As the strangely alluring monolith of everything right-thinking folk despise, there’s no denying the car-crash appeal of the likes of the Daily Mail; car crashes being exactly the kind of thing they longingly tease the public with graphic pictures of. It’s their duty to show us pictures other newspapers might disgracefully be printing; I think that’s their standpoint, I’m sure you appreciate the morals are a little vague.
However, there is an equally murky world on a local level. There was a report recently in my local rag, the Cambridge News, telling of a local girl who fell from the top of a multi-storey car park. The headline, should the details of the story not have enough drama (and indeed upset for her family and friends) opts to categorise it as a ‘plunge’. To ensure there is a full understanding, the first paragraph reads:
“A teenage girl was fighting for her life last night after she survived a plunge from the top of a multi-storey car park in Cambridge”.

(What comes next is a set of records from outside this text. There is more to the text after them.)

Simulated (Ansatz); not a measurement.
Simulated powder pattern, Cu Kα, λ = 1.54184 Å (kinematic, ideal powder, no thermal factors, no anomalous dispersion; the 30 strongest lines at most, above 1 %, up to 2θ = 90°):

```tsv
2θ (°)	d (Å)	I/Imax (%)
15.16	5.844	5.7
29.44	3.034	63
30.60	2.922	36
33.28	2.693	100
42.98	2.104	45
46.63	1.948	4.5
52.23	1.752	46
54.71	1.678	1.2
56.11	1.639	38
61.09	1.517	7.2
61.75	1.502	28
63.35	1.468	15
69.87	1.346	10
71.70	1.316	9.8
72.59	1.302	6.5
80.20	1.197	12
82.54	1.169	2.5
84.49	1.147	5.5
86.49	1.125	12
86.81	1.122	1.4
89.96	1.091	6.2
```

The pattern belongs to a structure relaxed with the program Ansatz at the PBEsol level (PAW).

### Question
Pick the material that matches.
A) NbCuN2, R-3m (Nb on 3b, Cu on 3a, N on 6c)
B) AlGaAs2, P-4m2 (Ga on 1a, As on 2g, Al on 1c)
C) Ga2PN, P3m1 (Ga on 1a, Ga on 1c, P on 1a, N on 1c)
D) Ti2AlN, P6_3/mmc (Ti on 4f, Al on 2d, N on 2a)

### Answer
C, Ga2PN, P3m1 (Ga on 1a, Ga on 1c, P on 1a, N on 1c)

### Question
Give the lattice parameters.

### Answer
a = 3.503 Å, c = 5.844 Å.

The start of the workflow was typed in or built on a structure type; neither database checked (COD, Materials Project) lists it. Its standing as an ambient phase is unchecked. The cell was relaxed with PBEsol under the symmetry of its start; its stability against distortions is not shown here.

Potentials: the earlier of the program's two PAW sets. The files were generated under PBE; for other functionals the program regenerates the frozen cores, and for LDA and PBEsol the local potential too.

“Plunge” like “romp”, “sex-act” and “tragic” is a word now rarely used other than in a newspaper. As such, it has taken on a rather cartoony quality, evoking images of Wile E. Coyote more than a serious situation. You would hope for simple, plainly written facts in a newspaper for a local area with a limited readership but the hyperbole seems even more gratuitous than the national papers. Who are these mystery people being pandered to?
Cut to later in the same week – a pensioner complained to Cambridge train station that the wall of the urinals at the station (I know, I know) was so shiny that the mirrored effect, in the paper’s words, found the gentleman with his “privacy left in tatters”. Tatters! It’s at points like this that one begins to wonder whether language as we know it still exists. The commuter goes on:
“It’s dreadful. You can see everyone in full view and a little kid about 5 years old was there and having a good look round.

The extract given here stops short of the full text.